As police instructors and coaches, do we deliver the training necessary to prepare cops for every battle they may face? Are we creating a culture of training that will last a lifetime? How do we ensure that the training we provide is timeless?
Does the traditional style of delivery ensure that the intended product of our training – officers with improved human performance – can problem solve effectively in any given situation?
These are questions I often ask in the Instructional Leadership classes we teach, and I pose them to you here as I ask you to consider implementing Problem-Based Learning (PBL) in policing.

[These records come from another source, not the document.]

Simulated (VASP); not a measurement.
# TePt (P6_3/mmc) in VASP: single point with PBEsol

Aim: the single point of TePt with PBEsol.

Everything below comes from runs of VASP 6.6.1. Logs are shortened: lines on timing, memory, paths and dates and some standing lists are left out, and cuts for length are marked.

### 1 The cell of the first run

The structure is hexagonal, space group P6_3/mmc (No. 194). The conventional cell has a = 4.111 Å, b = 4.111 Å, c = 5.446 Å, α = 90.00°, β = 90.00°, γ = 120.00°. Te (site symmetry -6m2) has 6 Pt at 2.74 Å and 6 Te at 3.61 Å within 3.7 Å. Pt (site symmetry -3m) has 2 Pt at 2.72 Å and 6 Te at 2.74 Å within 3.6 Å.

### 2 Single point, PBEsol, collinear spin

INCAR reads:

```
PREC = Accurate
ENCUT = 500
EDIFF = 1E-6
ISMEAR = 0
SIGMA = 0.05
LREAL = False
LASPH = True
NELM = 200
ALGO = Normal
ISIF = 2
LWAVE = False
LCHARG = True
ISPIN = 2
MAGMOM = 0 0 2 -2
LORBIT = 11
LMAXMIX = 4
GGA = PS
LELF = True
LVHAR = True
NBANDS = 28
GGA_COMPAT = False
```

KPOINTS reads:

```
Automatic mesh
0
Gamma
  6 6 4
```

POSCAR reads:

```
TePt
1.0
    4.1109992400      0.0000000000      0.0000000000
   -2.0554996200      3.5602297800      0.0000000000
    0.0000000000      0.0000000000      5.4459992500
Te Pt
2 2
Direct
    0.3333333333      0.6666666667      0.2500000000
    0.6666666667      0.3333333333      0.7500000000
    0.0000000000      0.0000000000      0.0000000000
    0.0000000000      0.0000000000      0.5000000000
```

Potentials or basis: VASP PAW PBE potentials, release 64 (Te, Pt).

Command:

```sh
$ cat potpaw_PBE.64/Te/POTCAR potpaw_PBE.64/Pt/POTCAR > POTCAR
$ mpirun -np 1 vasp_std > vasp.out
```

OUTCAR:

A teaching style with two goals
Two leading experts in the field – Gerard Cleveland and Greg Saville – characterize PBL as a “different teaching style that has two goals.” The first goal is to increase the odds that a skill will be retained – the second goal is to transfer knowledge.
In traditional content-driven training, trainees acquire information from instructors – trainees learn mounds of instructor-provided information in a short time. If the instructors don’t provide the information, trainees will lack that knowledge.
In contrast, in problem-based learning (PBL), trainees apply knowledge as they acquire it. PBL includes the opportunity to solve problems according to an individual’s learning style (visual, auditory, or kinesthetic) as well as their own multiple intelligences.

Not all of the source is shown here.